One of Nicki Bluhm’s all-time favorite “backstage hangs” was at Targhee Fest in 2014.
She, Susan Tedeschi of the Tedeschi Trucks Bands, and Arleigh Kincheloe from Sister Sparrow and the Dirty Birds were all there, shooting the breeze, sharing stories from the road and killing time between their sets. It was a moment to take a break from a summer’s worth of tours and share their experiences as women on the road.
“It’s such a specific life, and it’s such a niche,” Bluhm said. “Being able to come together with women who are on the road, going through the same challenges you are, it’s really comforting.”

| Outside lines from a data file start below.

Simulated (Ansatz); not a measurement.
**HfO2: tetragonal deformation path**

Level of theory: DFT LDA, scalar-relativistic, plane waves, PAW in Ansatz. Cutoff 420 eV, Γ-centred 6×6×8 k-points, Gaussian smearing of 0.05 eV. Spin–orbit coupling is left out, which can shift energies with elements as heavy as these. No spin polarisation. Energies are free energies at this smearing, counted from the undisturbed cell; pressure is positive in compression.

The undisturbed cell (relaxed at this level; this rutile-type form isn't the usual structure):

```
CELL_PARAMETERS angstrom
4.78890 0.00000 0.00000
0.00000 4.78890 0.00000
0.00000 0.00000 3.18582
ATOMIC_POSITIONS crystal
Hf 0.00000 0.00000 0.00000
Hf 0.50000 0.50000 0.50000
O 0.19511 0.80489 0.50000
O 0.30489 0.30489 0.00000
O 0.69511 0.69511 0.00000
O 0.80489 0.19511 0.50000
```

This year Bluhm will return to Targhee Fest, which will run Friday through Saturday. She is the only one of that group of three talented women to return for the festival’s 15th year, but she’s hardly the only talent set to take the stage. The acts range from other female-fronted groups like Larkin Poe, which plays a style of blues that’s a far cry from Bluhm’s softer singer-songwriter style, to a prodigy of New Orleans’ party-centric funk scene, Trombone Shorty.
The lineup isn’t all bluegrass (you’ll have to wait until August to get your three-day dose of pickin’ and fiddlin’). It’s not all folk, not all funk, not all country. There’s a little bit of something for everyone, stretching from The Commonheart’s opening soul set to Los Lobos’ and Drive-By Truckers’ Friday and Saturday night headlining performances and, finally, to Trombone Shorty’s sure-to-be ground-shaking closing set on Sunday.
Though there’s a little bit of everything for the audience, there’s also something in it for the artists. Sure, they aren’t responsible for selling all the tickets, but it’s more than that. It’s a time to take a step back, look around, learn a few things — and vent — backstage and become inspired by the artists around them.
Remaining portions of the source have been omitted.